BackgroundInfo:
I am scraping amazon. I need to set up the session cookies before using requests.session.get() to get the final version of the page source code of a url.
Code:
import requests
# I am currently working in China, so it's cn.
# Use the homepage to get cookies. Then use it later to scrape data.
homepage = 'http://www.amazon.cn'
headers = {'User-Agent':'Mozilla/5.0 (Windows NT 6.1) AppleWebKit/537.36 (KHTML, like Gecko) Chrome/54.0.2840.99 Safari/537.36'}
response = requests.get(homepage,headers = headers)
cookies = response.cookies
#set up the Session object, so as to preserve the cookies between requests.
session = requests.Session()
session.headers = headers
session.cookies = cookies
#now begin download the source code
url = 'https://www.amazon.cn/TCL-%E7%8E%8B%E7%89%8C-L65C2-CUDG-65%E8%8B%B1%E5%AF%B8-%E6%96%B0%E7%9A%84HDR%E6%8A%80%E6%9C%AF-%E5%85%A8%E6%96%B0%E7%9A%84%E9%87%8F%E5%AD%90%E7%82%B9%E6%8A%80%E6%9C%AF-%E9%BB%91%E8%89%B2/dp/B01FXB0ZG4/ref=sr_1_2?ie=UTF8&qid=1476165637&sr=8-2&keywords=L65C2-CUDG'
response = session.get(url)
Desired Result:
When navigate to the amazon homepage in Chrome, the cookies should be something like:
As you can find in the cookies part,which I underscore in red, part of the cookies set by the response to our request to the homepage is "ubid-acbcn", which is also part of the request header, probably left from last visit.

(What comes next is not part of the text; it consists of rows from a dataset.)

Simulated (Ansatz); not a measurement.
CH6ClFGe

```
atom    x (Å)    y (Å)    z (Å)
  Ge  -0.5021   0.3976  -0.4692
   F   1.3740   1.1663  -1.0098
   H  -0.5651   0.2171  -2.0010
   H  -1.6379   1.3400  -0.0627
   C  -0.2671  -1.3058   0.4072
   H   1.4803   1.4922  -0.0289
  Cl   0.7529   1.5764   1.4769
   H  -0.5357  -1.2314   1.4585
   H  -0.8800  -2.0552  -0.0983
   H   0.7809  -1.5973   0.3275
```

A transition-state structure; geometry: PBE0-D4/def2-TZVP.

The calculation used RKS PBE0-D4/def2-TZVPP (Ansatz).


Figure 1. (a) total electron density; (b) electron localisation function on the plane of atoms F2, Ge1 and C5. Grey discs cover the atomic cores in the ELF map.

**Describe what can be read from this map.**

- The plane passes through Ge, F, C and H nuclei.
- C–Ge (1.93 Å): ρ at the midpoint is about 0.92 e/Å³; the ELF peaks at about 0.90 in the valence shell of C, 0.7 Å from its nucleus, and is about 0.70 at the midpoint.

So that is the cookie I want, which I attempted to get by the above code.
In python code, it should be a cookieJar, or a dictionary. Either way, its content should be something that contains 'ubid-acbcn' and 'session-id':
{'ubid-acbcn':'453-7613662-1073007','session-id':'455-1363863-7141553','otherparts':'otherparts'}
What I am getting instead: The 'session-id' is there, but the 'ubid-acbcn' is missing.
>>homepage = 'http://www.amazon.cn'
>>headers = {'User-Agent':'Mozilla/5.0 (Windows NT 6.1) AppleWebKit/537.36 (KHTML, like Gecko) Chrome/54.0.2840.99 Safari/537.36'}
>>response = requests.get(homepage,headers = headers)
>>cookies = response.cookies
>>print(cookies.get_dict()):
>>{'session-id': '456-2975694-3270026','otherparts':'otherparts'}
Related Info:
- OS: WINDOWS 10
- PYTHON: 3.5
- requests: 2.11.1
I am sorry for being a bit verbose.
What I tried and figure:
- I googled for certain keywords, but nobody seems to be facing this problem.
- I figure it might be something to do with the amazon anti-scraping measure. But other than change my headers to disguise myself as a human, there isn't much I know I should do.
- I have also entertained the possibility that tt might not be a case of missing cookie. But rather I have not set up my requests.get(homepage,headers = headers) properly, hence the response.cookie is not as expected. Given this,I have tried to copying the request header in my browser, leaving out only the cookie part, but still the response cookie is missing the 'ubid-acbcn' part. Maybe some other parameter has to be set up?